I just finished watching a video of a show I recently did with my improv group. Wow, do I ever look weird on camera. I got a very different perspective on my stage presence. Some hints to myself for potential improvement:
1. Work out more, buddy. Your shirt was taking up too much room on stage. It would have been okay if the video was shot in widescreen, but unfortunately it was made for TV.
2. Less blocking, more flow. I noticed that Jay, especially, is very good at taking a cue (“offer”) and running with it. The others were pretty good too. I was pretty good at throwing ideas out there, but I could have given more energy back to the offers being sent my way.

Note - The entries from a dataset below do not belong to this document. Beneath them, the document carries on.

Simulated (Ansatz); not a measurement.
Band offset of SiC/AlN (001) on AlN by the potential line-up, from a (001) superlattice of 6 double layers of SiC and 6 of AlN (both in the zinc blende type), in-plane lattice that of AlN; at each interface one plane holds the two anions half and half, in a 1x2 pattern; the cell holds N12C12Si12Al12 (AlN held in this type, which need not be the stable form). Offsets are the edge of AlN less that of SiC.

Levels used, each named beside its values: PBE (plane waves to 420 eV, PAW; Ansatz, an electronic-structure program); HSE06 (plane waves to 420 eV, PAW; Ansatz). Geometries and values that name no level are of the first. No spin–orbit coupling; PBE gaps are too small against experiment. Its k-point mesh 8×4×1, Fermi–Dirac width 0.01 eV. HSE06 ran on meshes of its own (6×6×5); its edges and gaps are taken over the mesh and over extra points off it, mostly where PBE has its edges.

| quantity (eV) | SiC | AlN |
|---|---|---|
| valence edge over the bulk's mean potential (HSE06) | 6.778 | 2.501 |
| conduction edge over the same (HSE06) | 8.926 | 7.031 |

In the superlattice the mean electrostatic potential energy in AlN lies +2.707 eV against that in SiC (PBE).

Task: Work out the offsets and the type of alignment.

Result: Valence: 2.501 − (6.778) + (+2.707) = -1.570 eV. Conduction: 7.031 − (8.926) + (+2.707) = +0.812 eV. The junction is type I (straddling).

For those not familiar with improv theatre, I’ll explain. To make an improv show interesting and fun, everyone has to keep up the flow of responding to each other’s ideas. Because there is no script, it’s all about building an idea on the spot. So if Jay says, “Hey, let’s go to the park!” the most improv-friendly thing I could say is “Ya! That’s a great idea! Maybe we’ll bump into those hot girls we saw the other day.” Respond positively, and build on it.
The wrong thing to say – and there is such a thing as right and wrong with improv – is, “Na. The park is stupid. Let’s do something else more fun.” And stop.
That last line is called “blocking.” (Not to be confused with “blocking” in mainstream theatre, which refers to the placement of actors on the stage.) In improv theatre, “blocking” is when you block someone’s idea and stop the flow. I never intentionally did this, but it happened when I didn’t listen properly to what the others were saying. Perhaps I was too busy in my own head thinking of something clever on my own, instead of taking the offer (the other guy’s line) and building on it. I didn’t exactly say ‘no’ directly. But there were a few times when I simply didn’t respond at all to what someone else was saying or doing, and I headed in a different direction entirely.
All that said, I had a great time doing the show, and I’m looking forward to more improv shows in the new year.